Kyle Schwarber has had an unusual -- yet productive -- 2024 season. But it is hard to wonder when a signature power surge is coming for the Phillies' veteran slugger.

After splitting their two-game series split against the New York Mets in London this weekend, the Phillies will have another day off as they travel back to the United States before beginning six-game road stretch against the Boston Red Sox and Baltimore Orioles. Here are five thoughts on the current state of the Phillies:

Kyle Schwarber's atypical season

Schwarber's 2024 has been very dissimilar to the years he had in 2022 and 2023 for the Phillies — which is not necessarily an entirely bad thing. 

The most noteworthy change is in Schwarber's power. The veteran slugger hit 46 homers in 2022 and topped it with 47 in 2023. As things currently stand, he is on pace to finish 2024 with just 27 home runs. Schwarber, known for his dominance in the month of June, has not yet gone yard since the calendar turned its page: in fact, he only has three homers since the start of May.

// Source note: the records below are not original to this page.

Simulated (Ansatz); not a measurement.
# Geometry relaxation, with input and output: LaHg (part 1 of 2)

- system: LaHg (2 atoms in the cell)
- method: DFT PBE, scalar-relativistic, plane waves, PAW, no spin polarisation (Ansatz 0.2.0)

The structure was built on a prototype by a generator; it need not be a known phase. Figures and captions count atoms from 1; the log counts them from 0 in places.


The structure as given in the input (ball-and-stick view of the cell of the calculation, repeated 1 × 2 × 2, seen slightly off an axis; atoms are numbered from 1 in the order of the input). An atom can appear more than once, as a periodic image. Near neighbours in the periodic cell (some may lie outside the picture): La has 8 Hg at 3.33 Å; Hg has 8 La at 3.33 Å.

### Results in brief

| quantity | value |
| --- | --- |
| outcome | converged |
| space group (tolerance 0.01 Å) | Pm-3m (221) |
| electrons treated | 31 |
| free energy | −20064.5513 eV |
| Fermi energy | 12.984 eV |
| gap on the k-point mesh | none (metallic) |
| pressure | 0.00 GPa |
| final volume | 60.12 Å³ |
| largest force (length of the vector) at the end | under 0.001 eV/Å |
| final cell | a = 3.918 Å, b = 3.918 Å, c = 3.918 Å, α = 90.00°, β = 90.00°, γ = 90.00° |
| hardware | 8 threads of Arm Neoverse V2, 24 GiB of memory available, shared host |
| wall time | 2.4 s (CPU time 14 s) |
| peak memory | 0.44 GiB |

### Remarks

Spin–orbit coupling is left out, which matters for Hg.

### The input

Despite that power outage, Schwarber is finding ways to be more productive as a table-settle in the leadoff spot. His .357 on-base percentage so far in 2024 is easily the best it has been during any season in his Phillies tenure, as is his .235 batting average. 

For most of his career, Schwarber has struggled against left-handed pitchers relative to right-handed arms — as is the case for the vast majority of lefty sluggers. But, somehow, it has been the southpaws who Schwarber has excelled against in 2024: 

Schwarber vs. RHP in 2024Schwarber vs. LHP in 2024 
.170 AVG.320 AVG
.308 OBP.426 OBP
.326 SLG.476 SLG

One has to wonder if Schwarber is sacrificing power for improved on-base skills, and whether or not that is a viable trade-off for the Phillies moving forward.

Whit Merrifield shows signs of life across the pond

Merrifield, signed to a deal worth $8 million in 2024 to be a super utilityman of sorts, has struggled mightily since first donning a Phillies uniform. His playing time was rapidly declining, but the injuries to Brandon Marsh and Kody Clemens opened the door for him to see a bit more action. He was failing to take advantage of the opportunities until the team traveled to London.

In 33 games (27 starts) this season before the London series, Merrifield, 35, was slashing .171/.250/.267. He has drawn the ire of many Phillies fans who expected something resembling the type of performance that sent Merrifield to the All-Star Game last season. 

Phillies manager Rob Thomson said soon before the trip that in order to get right, the nine-year major-league veteran needed more plate appearances, which frustrated some. 

With left-handed starting pitchers on the mound for the Mets in both games, the right-handed-hitting Merrifield manned left field in each contest, and finally started to give Thomson a glimpse of the results the team had hoped for when they made him their most significant offensive addition of the offseason.

With two outs in the fourth inning on Saturday, Merrifield smoked a three-run home run into the Phillies' bullpen in left-field. 

Merrifield's biggest issue this season has been the lack of hard, impactful contact: his average exit velocity of 82.7 miles per hour is near the bottom of the pack in Major League Baseball. His three-run shot off Mets starting pitcher Sean Manaea came off the bat at 101.5 miles per hour — not exactly an elite figure, but a sign of improvement for Merrifield.

In the fourth inning on Sunday, Merrifield produced a run-scoring single with a pristine piece of hitting: he stayed focused on a tough breaking ball from Mets starting pitcher Jose Quintana down and away and poked it to the opposite field for a base knock. Just like that, he doubled his season-long RBI total — from four to eight — in just two swings.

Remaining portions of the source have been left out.